Greyskull High*

*The school’s name has been changed for the sake of anonymity.
(c) cinderellasg/Flickr

They stare. Stare at the new guy in the cheap suit. Thirty-two Glaswegian teenagers with gelled hair and fake tans, stinking of Lynx, chewing gum and fiddling with phones. They stare at you, in your new shoes, taking notes in wobbly handwriting. You stand in the corner. Avoid eye contact. An imaginary force pins you against the wall, next to the door. You cannot cross that boundary. That is their territory, not yours. They smirk. Sneer. Talk about you in barely disguised whispers. “Who the f…?” “Looks like a…”

You scribble in your notepad. You are here to observe. You write down thoughts on the layout of the room, the seating plan, the lighting, the wall displays, the way the pupils enter, the distribution of resources, the temperature, the lack of plant life, the stains on the floor, the graffiti on the desks, the smell, the noise from the corridor, the ratio of girls to boys, the lack of school uniform, the worrying amount of teenage thigh on display. Still, they stare. The teacher ambles to the front of the room, shouts at them to shut up. They carry on talking. The teacher shouts again. “This is Mr Gillespie!” he yells, pointing at you. “He’s a student teacher, and he’s going to be spending some time with the class. Say hello.”

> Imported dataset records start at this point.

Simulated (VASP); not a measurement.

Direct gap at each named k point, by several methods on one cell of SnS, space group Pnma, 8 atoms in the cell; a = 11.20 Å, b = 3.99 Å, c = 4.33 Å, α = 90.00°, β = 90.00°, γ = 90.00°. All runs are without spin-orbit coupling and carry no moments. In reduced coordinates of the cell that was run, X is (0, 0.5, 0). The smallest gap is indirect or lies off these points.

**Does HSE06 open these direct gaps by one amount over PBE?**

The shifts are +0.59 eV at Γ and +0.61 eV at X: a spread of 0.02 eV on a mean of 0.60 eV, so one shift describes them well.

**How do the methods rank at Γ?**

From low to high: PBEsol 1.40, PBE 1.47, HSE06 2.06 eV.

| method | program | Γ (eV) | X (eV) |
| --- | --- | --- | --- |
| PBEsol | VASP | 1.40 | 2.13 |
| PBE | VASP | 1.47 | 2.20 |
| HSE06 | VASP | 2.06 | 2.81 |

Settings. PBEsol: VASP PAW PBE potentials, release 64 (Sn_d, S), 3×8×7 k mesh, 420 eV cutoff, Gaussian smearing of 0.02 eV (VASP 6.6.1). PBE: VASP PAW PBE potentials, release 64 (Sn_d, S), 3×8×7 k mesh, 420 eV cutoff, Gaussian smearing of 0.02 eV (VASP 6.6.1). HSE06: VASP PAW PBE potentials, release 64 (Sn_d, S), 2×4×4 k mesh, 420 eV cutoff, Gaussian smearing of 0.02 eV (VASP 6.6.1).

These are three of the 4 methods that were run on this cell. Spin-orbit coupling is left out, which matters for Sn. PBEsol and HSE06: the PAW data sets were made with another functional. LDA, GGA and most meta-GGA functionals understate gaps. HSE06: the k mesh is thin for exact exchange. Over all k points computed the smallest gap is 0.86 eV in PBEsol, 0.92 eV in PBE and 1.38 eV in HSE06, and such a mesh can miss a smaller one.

Student teachers spend eighteen weeks on placement in schools. They take up to 70% of a full timetable. They plan lessons, create resources, mark assignments, set homework, attend parents’ nights, mete out discipline. They spend these days lecturing, questioning, shouting, smiling, laughing, farting, stamping, clapping, singing, stuttering, sweating, writing, ticking, crossing, counting and cursing. They don’t get paid. They borrow classes from established teachers to learn their trade. Sometimes the established teachers sit at the back of the room taking notes, interfering with lessons or reading the newspaper. Sometimes the established teachers squirrel themselves away in the staffroom or go round the corner to Starbucks. No two lessons are ever the same for the student teacher.

When the bell rings on my first day I feel physically sick. I have not been in a classroom since I left school nine years ago. My placement is at Greyskull High in one of the toughest areas of Glasgow, surrounded by schemes plagued by unemployment, drug abuse and casual violence. I am supposed to observe for the first week, but the thought of being exposed to these streetwise kids, these spitting, swearing, posing kids, has kept me awake at nights. What will they make of me, with my fauxhawk hairstyle and leather manbag? Can I engage them, hold their attention? I am not a PE teacher, who can run them ragged on the football pitch, or a technical teacher who will let them play with soldering irons and chisels. In my class they will not learn to cook meals or blend paints. Nothing hands-on. I am an English teacher, armed with powerpoints on Shakespeare, spelling mnemonics and a bank of creative writing prompts. What will they make of it? Can I harness these little people, these lunatic children, with the power of a perceptive metaphor? Have they heard of a simile before? Do they care?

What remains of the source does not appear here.